Tan questions the modern and post modern idea of "empty homogenized" clock time, where all of time is measured out into single and impartial moments that can be controlled. For me i was struck by the reality that not everyone always had clocks on there wall, and for all of time...time has not been measured by the passing of measurable moments. Another way of looking at time is as "liturgical", filling time with meaning....here are some of my favorite quotes from the blog:
When time becomes defined by an endless string of moments, what becomes denied is the possibility of radical transformation, what Walter Benjamin calls a “Messianic cessation of happening”. Things are always the way they are, and things will always be the way they are. There is a despair that becomes particularly acute when you consider that in postmodernity, the essentially modern search continues for individual security. There is a hyper-emphasis on the isolated monad, which heightens the sense that social relations are, as Daniel M. Bell observes, merely relations of “combat and sheer assertion”.
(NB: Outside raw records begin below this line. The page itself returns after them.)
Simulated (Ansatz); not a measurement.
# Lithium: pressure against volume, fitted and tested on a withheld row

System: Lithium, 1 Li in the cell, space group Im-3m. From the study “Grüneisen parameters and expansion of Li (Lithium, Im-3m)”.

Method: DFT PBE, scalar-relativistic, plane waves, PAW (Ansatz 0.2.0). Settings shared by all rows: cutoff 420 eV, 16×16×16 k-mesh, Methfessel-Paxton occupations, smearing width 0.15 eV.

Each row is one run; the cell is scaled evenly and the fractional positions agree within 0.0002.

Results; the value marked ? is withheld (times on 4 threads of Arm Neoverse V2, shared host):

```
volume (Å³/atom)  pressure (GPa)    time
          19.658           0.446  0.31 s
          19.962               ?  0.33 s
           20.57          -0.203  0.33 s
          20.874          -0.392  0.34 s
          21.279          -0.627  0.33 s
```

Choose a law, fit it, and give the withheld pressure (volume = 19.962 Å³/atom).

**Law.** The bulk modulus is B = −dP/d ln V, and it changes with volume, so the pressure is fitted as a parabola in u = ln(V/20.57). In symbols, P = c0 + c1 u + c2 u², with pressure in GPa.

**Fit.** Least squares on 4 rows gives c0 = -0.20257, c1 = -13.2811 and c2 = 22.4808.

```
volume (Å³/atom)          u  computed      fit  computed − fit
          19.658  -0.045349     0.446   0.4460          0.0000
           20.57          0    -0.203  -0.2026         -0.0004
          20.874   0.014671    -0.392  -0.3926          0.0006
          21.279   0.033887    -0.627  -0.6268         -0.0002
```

both modern and postmodern time requires stripping time of any significance. Liturgical time, by contrast, in following a liturgical calendar, actually fills the time with meaning.
Tan's thoughts are interesting and deep, and I enjoyed reading through it. I just got onto Tan's work today, but I like what I initially see of him. Tan is a professor of theology and philosophy at the Australian Catholic University, he edits a blog called the "divine wedgie" and already I have found his doctoral thesis and another paper he wrote online: thick stuff that I am looking forward to getting into at some point.